200 STORIES, FEATURING MARIDETH SISCO
As Missouri Folk Arts staff continues to share 200 stories over the course of 52 weeks in 2021, we occasionally will feature guest portraits composed by community scholars. Previously, we shared a story by Marideth Sisco about the late Jennie Cummings, founder of the Missouri Cowboy Poetry Festival. That story was based on interviews and research that Sisco conducted in 2019. Additionally, our recent post about the Old-time Music, Ozark Heritage Festival was deeply informed by Sisco’s research report. Today, we share something a little different–a self-portrait of one of Missouri’s celebrated storytellers and vocalists. We hope you enjoy author Marideth Sisco’s portrait of storyteller Marideth Sisco, about how she came to be a storyteller and how she learned to teach her apprentices to be storytellers, too.
VOICES IN THE DARK
by Marideth Sisco
I was a storyteller before I had language. My earliest memories are front porches and firesides, the nighttime filled with the voices of my family conveying humor, love, and sadness, telling our stories.

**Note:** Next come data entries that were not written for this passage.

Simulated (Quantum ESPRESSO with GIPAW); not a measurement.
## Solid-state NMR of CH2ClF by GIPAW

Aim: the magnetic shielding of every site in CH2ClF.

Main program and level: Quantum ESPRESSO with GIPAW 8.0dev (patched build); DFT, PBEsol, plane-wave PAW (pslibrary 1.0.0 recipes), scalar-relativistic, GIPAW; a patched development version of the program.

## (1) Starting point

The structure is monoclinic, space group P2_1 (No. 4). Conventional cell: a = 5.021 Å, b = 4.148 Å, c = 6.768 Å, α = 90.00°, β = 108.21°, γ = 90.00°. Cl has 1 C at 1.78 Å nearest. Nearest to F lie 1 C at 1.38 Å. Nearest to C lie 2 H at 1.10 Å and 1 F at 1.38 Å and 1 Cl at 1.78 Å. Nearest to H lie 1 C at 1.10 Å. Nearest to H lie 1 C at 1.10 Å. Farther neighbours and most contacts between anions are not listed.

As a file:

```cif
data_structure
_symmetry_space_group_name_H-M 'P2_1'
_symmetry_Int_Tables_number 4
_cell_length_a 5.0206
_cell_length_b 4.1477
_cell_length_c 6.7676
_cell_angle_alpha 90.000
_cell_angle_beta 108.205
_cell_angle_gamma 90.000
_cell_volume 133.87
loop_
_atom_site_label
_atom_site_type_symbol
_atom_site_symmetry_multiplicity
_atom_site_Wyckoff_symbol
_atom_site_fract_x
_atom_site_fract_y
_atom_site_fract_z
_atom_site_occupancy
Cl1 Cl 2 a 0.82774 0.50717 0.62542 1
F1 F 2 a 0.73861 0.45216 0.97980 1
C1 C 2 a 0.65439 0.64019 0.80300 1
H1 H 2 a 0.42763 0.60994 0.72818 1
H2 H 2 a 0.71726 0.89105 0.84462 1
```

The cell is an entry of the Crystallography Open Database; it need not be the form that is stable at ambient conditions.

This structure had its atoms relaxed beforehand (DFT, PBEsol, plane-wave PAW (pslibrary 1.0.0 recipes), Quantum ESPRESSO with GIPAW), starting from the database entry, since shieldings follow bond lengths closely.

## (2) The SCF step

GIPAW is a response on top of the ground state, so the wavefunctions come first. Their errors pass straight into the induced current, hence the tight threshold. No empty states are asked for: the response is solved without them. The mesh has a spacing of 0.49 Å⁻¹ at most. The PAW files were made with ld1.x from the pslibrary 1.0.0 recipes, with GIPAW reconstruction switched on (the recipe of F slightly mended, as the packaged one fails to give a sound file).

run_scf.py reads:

Once I had language, I began interpreting the tales they told when the family gathered at day’s end, telling what happened, pondering what it meant. In deep summer darkness, stories mingled with the soft flutter of a folded newspaper as they fanned away the heat. In winter, it was flickering firelight, the wood- or coal-scented air, the sudden bitter draft as someone entered or left the one room where the heat was kept. And always the stories. And songs. My grandmother’s cracked soprano. Uncle Tom’s clear tenor. Voices entwining in the dark, inscribing the boundaries of my world.
One thing I learned early was that if I curled up beneath or behind a chair and feigned sleep, I might hear the really good stories they saved for after the children were asleep. How Daddy’s brother Bob stole his in-law’s timber. The unfortunate Lyle Harvey, shot by his wife’s lover as he tried to tell the man he could have her. Molly’s son, Dorris, who never returned from the war. They were people I only knew of by name. It didn’t matter. They were characters in an ongoing fable of who we were as a family. As I grew older, I joined to weave in stories where I was one of the characters.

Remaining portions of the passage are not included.